What do Bankers Have to do With Oceans, Ice Sheets and Orangutans?

November 16, 2011

The Occupy Movement isn’t just about bankers, or cuts. It’s much deeper, broader and more complex than that… and it’s got a lot to do with loving this earth we live on.

Environment and economics are inextricably linked. One doesn’t have to understand fractional reserve banking to understand this. The current profit-driven economic system is not sustainable, literally. In a world of finite resources we cannot have perpetual growth, it won’t work. Already the financial system in the Western world has begun to implode. We’ve knocked back the ‘good’ times – the greed times – and now we’re lurching about like drunkards trying to pretend we just need a cup of coffee and then we’ll be fine to drive.

It’s time the car keys were confiscated because it’s not just economies that we’re crashing, it’s the planet.

Economic and social injustice is what many of us are feeling most keenly at the moment but we can’t afford to ignore the looming dual impacts of climate change and resource scarcity. They’ll hit the most vulnerable first, especially those living in marginal lands – the deserts of Africa, the floodplains of Bangladesh – while the super-wealthy 1% will relocate to the least affected areas and insulate themselves in robust palaces. We can’t wait until our low-lying cities flood, until the glaciers melt and the gorillas are gone before we do something about it; if we do it’ll be too late, we’ll be trapped in a chain-reaction of crises way more severe than job losses and home repossessions.

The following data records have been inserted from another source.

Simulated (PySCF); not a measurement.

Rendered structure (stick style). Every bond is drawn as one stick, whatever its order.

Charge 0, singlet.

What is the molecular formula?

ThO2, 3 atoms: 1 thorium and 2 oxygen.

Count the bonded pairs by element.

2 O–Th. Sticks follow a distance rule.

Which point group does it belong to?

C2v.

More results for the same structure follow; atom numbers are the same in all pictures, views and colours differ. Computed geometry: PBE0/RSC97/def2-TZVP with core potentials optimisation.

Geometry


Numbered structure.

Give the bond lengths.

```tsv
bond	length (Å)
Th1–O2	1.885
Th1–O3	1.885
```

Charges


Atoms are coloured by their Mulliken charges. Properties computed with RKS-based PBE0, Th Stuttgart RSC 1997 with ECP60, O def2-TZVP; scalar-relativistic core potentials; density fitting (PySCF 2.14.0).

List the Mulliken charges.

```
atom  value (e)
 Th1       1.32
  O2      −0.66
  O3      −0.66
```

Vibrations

So, in addition to railing at banks and corporations for stealing our money and corrupting the politicians who are supposed to represent us we must remember that they are the ones destroying our land – again, for their own profits. Extracting oil from the tar sands of Canada, deep-water oil drilling in the Arctic, fracking for gas in Lancashire, slashing rainforests to grow cash-crops such as palm oil; these environmentally devastating practices need to be stopped.

British environmental lawyer Polly Higgins has proposed to the UN that Heads of State and directors of corporations be required to take individual and personal responsibility for their actions; that ecocide, the environmental equivalent of genocide, becomes an International Crime Against Peace (alongside genocide itself, crimes against humanity, crimes of aggression and war crimes).

While this may give profit-hungry polluters pause for thought, it’s not just the elites who need to re-evaluate; we all do. We need to stop being selfish. Selfishness is behind the unsustainable profit-driven economy, the destruction of environments, over-fishing, over-consumption, pollution and war. We need to look at what is really needed to have a decent quality of life. Let’s try to get those things – food, clean water, shelter, warmth, security, community, education, leisure, meaningful pursuits – for everyone on the planet… and get rid of everything else. Stop lusting, hoarding and competing. Demand that the bankers do their bit but be prepared to do our bit too. If everyone stopped being selfish we have the intelligence and resources to sort it out. For example, an IPCC Report (Inter-governmental Panel on Climate Change) shows that with political will and investment we could meet 80% of the world’s energy needs with renewables by 2050.

That would go some way towards heading off environmental catastrophe; towards saving the oceans, the ice, the orangutans and the people. We might even find enough compassion in our hearts to invite the bankers onto the ark.